So I think that, whilst the Attorney-General is interested in setting up a genuine review of the court system - and I think there is a positive aspect in that - there is certainly a major gap in what needs to be done in this area. That gap is probably emphasised by the further restriction that was put on Mr Curtis, and that is found in these words:

The Attorney-General has specifically directed the development of a unified court system as a model for reform.

So Mr Collaery has the idea that he wants a unified court system, which may be very good; it may be very bad - I am not an expert - but there is no room for manoeuvre on it. There is no room for discussion. The work that has been done in this rather extensive review has been done within that restriction, and that process of consultation within that restriction seems to me to lead to a specific result in the same way that the school closures lack of consultation process led to a specific result - and there is a problem.

I do not want you to mistake me and say that I think that this process has been terrible. What I am saying is that there is a role for this process, but that is not enough. It is a restricted process and what we need is a much more open process whereby we have the opportunity, indeed the responsibility - which the Attorney-General has taken on - to review our courts and to look at what might be the best way to deal with those courts. Indeed, I could go on further in that way, but I think it would tend to be repetitive.

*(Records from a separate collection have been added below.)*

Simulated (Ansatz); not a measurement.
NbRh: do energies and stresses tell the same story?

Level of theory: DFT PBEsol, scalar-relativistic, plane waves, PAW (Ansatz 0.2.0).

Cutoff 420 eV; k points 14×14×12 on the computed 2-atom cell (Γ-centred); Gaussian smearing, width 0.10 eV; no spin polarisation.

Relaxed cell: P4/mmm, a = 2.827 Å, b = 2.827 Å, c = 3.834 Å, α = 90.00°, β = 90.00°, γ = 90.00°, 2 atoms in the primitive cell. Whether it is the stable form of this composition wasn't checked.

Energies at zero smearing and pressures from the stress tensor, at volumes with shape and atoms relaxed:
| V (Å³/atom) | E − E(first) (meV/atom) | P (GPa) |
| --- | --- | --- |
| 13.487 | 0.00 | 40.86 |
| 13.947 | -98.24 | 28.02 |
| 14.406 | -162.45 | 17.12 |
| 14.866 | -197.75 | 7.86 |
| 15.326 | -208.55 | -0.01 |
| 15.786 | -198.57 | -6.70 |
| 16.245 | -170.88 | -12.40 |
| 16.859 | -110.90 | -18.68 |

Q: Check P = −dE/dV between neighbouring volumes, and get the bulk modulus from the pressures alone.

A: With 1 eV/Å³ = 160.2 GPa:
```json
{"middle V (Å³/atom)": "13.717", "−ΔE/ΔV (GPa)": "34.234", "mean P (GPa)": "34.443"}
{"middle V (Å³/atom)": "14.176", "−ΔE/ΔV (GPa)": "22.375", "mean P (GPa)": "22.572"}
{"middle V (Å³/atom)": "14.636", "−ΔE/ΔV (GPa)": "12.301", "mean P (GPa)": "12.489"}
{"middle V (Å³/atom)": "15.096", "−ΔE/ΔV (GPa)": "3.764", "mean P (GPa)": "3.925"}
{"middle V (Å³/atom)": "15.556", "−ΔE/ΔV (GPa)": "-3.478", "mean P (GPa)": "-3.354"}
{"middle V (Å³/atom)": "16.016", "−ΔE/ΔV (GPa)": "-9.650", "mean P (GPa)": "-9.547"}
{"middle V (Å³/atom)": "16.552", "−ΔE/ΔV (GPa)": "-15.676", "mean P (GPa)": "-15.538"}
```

What I really would like to emphasise is that the most important thing for ordinary people is not how the lawyers are going to be able to deal with the court but how ordinary people can get in and use the court system with the least possible flak and the least possible cost, and I do not believe that this review in any way starts to address those issues. That is no reflection on Mr Curtis. Rather it is a reflection on the Attorney-General, who has not given him the opportunity to do that because he has restricted Mr Curtis in the specific objectives and has not allowed him to operate beyond those objectives.